The Pinch

The Pinch

 

  “Rock! Rock! ROCK!”

 

My head snapped up as Cheyne’s voice sounded over the wind.  The stone plummeted toward me, and I jumped forward.  Everything went white. I crashed to the ground, ears ringing. Instinctively, I was on my feet running.  I slammed into the base of the main wall of the Great Cross Pillar, fell again to the ground, stumbled to my feet and ran along the length of the wall. Finally I slumped, breathing heavily. A moment later I realized that the rock had hit me in the back.

  

It was May of 2015, and Cheyne Lempe and I were in Baffin Island in far northern Canada on our first arctic expedition.  Seventy-two hours of air travel and a five-hour snowmobile ride had deposited us in one of the world’s most spectacular big-wall arenas, the Sam Ford Fjord.  The rock of the Sam Ford formed 3.6 billion years ago but was buried, smashed, super-heated and re-exposed just 1.8 million years ago when it was carved by the massive glaciers of the Pleistocene era.  Now, 4,000-foot vertical walls erupt straight from the meandering ocean inlets.

 

These inlets, well within the Arctic Circle, remain frozen for most of the year, thawing for only a short period, in a chaotic mix of icebergs and ocean. For big-wall climbing, the season is May and early June, when you can access the walls by snowmobiles but before the breakup of the sea ice later in the summer. Even during this prime season, temperatures are often below zero, with occasional blizzards and other hazards.  

 

“The threat of polar bears is very real,” Levi Palituq told us as we pulled away from the airport in Clyde River.  Palituq, a quiet, crewcut Inuit  is the local expert on the fjords and big walls on the east coast of Baffin Island.  We would later find out that even in whiteout conditions, where the ground and sky fade into one, Palituq knew the way.
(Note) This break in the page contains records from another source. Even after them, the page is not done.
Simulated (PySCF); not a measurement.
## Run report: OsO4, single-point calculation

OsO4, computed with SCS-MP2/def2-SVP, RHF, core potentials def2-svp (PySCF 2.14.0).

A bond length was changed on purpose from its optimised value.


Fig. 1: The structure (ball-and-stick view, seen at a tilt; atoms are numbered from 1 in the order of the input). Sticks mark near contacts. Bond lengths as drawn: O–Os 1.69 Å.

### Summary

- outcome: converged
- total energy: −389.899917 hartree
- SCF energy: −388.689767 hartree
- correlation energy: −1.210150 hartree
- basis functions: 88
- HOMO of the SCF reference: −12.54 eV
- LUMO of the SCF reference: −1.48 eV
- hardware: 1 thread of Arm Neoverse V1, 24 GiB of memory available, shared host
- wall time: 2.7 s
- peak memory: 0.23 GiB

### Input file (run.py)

“You’re going to an extremely remote place where you won’t see anyone, and it is very possible you will see a bear,” he warned.

 

The next day, from a wooden sledge towed behind a snowmobile, we watched the terrain shift. The snowy hills of Clyde River grew into the massive and seemingly never-ending vertical walls of the Sam Ford Fjord.

 

Reaching our destination, we pulled the eight heavy haul bags from the sledges and onto the sea ice.  Above us towered the 3,000-foot Great Cross Pillar. Across the fjord, the Polar Sun Spire stood in the shade, clouds spinning around the summit 4,600 feet above the sea ice. 

 

Palituq and his partner pulled out a rifle and chambered a round, then handed it to me. Cheyne had already said he wanted nothing to do with the gun.  Our guides fired up their snowmobiles, waving but not looking back.  We stood alone on the sea ice, exposed and isolated with the wind howling in our ears.

 

“Do you want to boil water or hike a load to the base?” I asked.

 

“I’ll hike first then boil, we can trade off,” said Cheyne.   

 

We were equals in our icy wonderland. We each had different roles to fill, and together we had a balanced energy. I cracked the whip, always eager to get on the wall, while Cheyne demanded an eight-hour sleep schedule.  We found middle ground by sleeping for six hours, waking to my alarm, then deciding whether we should sleep another two. 

 

We quickly learned that the wind never stops blowing on the sea ice. But we had adopted the motto “Climb every day,” from our Polish big-wall heroes Marek Raganowicz and Marcin Tomaszewski, whom we knew from Yosemite. So despite the wind, we donned our layers, our balaclavas and our goggles and began the first pitch on the Great Cross Pillar. Our perceptions of scale and distance were seriously askew in this land without any markers of height and distance. The initial cliff band was almost double the height we expected.

 

Our Baffin trip had started off rocky, a missed flight, a forgotten passport and I could see the intensity of the Arctic weighed heavily on Cheyne who had married his Yosemite love, Jessica Pemble, just a month earlier. When I wasn’t looking he struggled to stay motivated, but when I was he forced a constantly positive attitude that drove us. We decided that any suggestion or idea should always be met with positivity. “Now that’s a great idea!” became our go-to line.

 

By the third day on the ice we were anxious to commit to the wall and leave the sea ice, where we were exposed and neurotic about encountering polar bears.  Every morning when nature called we scanned the horizon for the black nose of the great white bear.  We joked about carrying the rifle during our morning business.

 

On the fifth day we finally left these fears behind and moved to Camp 1, 1,200 feet up the wall, situated on a frozen-talus ledge the size of a football field.

 

The first pitch on the main wall foreshadowed what the route would entail: wide chimneys stuffed with loose rock and sand. The climbing was steep and the rocks we pulled from these gaping clefts fell far from the wall, smashing the ledge below us.

 

Our route, which would be the fourth on the formation, followed a massive cleft between the central and right pillars of the Great Cross. Unlike the younger granite of Yosemite or Patagonia where you can jam continuous cracks, the older rock of Baffin Island typically fractures in discontinuous, broken crack systems.

 

Progress was steady and the higher we climbed, the better the rock became. Every day we jumarred above camp and each led a full 60-meter pitch. When the rope went tight, we drilled an anchor and changed leads. We repeated this process for four days, fixing 800 feet of rope, before we finally packed our camp and hauled our bags higher on the wall to Camp 2.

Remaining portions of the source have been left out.